Yesterday, I was returning to the United States from Canada on the train, which is my favorite form of travel. As I (and everyone else on the train) was being made to wait at the border for about two hours by U.S. Customs and Border Patrol officials, I had plenty of time to reflect on the inanity of the delay.
I assume that on the Canadian side people are free to travel about Canada and between provinces without going through the types of government checkpoints that exist at the U.S-Canada border. No one seems overly concerned about the possibility that among all those freely moving individuals there might be some drug users, drug dealers, communists, and even possibly some terrorists. If there is a concern for such things, it’s obviously not big enough to warrant checkpoints within the country like the checkpoints that we had to go through at the U.S.-Canada border.
The situation is pretty much the same on the American side. Of course, on the U.S.-Mexican border there are Border Patrol checkpoints for travelers going east west (just like they have in communist countries). But I can only assume (and I could be wrong) that such checkpoints haven’t yet been established within the United States for east-west travelers on the U.S.-Canada border.
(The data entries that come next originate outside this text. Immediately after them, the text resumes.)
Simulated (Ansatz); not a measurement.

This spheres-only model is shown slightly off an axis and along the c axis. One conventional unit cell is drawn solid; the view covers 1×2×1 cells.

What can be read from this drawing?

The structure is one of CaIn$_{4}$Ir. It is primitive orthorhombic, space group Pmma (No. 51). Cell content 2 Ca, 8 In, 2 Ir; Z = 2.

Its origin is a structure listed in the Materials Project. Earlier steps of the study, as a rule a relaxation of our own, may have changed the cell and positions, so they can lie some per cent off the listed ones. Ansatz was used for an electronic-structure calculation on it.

Nonetheless, except for those checkpoints within the United States, by and large people within the United States are free to move about, including freely crossing state borders, without encountering the types of checkpoints that exist at the U.S.-Canada border. As in Canada, no one seems overly concerned about the possibility that among all these freely moving people within the United States there might be drug dealers, drug users, communists, and possibly even terrorists. At least they’re not so concerned that they’re calling for checkpoints at state borders and even local borders similar to the type of checkpoints between the U.S. and Canada.
Okay, so you’ve got all those freely moving people within Canada about whom no one over there is overly concerned. And you’ve got all those freely moving people here within the United States who no one over here is overly concerned about.
But as soon as you propose that all those freely moving people within Canada be free to cross the border into the United States without government obstruction and to move freely about the United States, U.S. officials have a conniption fit.
By the same token, if you propose that all those freely moving people within the United States be free to cross the border without obstruction and move about freely in Canada, Canadian officials have a conniption fit.
You see, what’s fascinating is that Canadian officials aren’t overly paranoid about the people moving freely within Canada but U.S. officials are. Conversely, U.S. officials aren’t paranoid about people moving freely within the United States but Canadian officials are. Each side thinks the other side is just filled with drug dealers, drug users, communists, and terrorists who would immediately cross the border and start freely moving within the adjoining country if there were no checkpoints between the two countries.
Why do people have a system that permits such nonsense? Because they have all grown up with it and therefore they just accept that it’s a permanent part of life, one that people can never get rid of. Even worse, since people are inculcated with the notion that they’ve been born and raised in a free society, they automatically assume that such checkpoints are an essential part of living in a free society. Worst of all, given the mindset of conformity and deference to authority that is molded in people by the government’s schooling system, most people are unable to ask and contemplate the most important question of all: “Why?”